The unprecedented blackout that brought the Iberian peninsula to a standstill at the end of April was caused by surging voltages triggering “a chain reaction of disconnections” that shut down the power network, an expert report commissioned by the Spanish government has found.
Speaking to reporters on Tuesday afternoon, the country’s environment minister, Sara Aagesen, ruled out a cyber-attack as the cause of the outage on 28 April, saying it had been down to a “multifactorial” system failure caused by the network’s inability to control grid voltage.
Aagesen said the blackout had a “multifactorial origin … In other words, it was caused by the confluence of a combination of factors. The cause of the zero [-power event] was a phenomenon of surging tensions [and] a chain reaction of control disconnections that cause further disconnections.”

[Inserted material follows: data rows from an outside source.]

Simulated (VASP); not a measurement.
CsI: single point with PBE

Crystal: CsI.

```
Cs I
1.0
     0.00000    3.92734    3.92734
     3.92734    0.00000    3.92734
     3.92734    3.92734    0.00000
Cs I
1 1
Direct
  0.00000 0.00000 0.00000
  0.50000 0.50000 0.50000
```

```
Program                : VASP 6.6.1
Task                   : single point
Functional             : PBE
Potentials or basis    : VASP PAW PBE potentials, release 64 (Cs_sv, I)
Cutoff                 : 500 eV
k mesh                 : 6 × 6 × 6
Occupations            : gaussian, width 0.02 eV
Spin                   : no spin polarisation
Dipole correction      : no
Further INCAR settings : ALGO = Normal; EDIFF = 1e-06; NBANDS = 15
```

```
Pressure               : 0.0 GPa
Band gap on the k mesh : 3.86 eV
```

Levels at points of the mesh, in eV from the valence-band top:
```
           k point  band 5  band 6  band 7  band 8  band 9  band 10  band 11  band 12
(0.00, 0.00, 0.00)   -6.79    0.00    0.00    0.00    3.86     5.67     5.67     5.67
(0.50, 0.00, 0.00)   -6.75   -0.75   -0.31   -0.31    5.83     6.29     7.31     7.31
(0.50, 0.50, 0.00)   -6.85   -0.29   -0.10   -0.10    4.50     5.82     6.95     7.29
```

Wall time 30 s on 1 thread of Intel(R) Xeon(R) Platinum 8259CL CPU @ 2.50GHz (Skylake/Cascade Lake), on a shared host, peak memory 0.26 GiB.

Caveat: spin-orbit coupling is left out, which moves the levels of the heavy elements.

The expert investigations focused on what happened at 12.33pm on Monday 28 April when, for five seconds, 15GW of the energy being produced – equivalent to 60% of all the energy being used – suddenly disappeared.
Aagesen said the research had uncovered “voltage instability” on the morning of the blackout and in the days leading up to it, followed by “oscillations” in the system between noon and 12.30pm that day.
“A second phase saw power losses, and a third phase led to the peninsular collapse,” she added.
The minister said the report’s key recommendations included strengthening supervision and compliance, and ensuring that Spain was properly protected against future voltage fluctuations.
She defended the socialist-led government’s commitment to increased use of renewable energy, which some had sought to portray as the cause of the blackout.
“We have a solid narrative of events and a verified explanation that allows us to reflect and to act as we surely will,” said Aagesen. “We believe in the energy transition and we know it’s not an ideological question but one of this country’s principal vectors of growth when it comes to re-industrialisation opportunities.”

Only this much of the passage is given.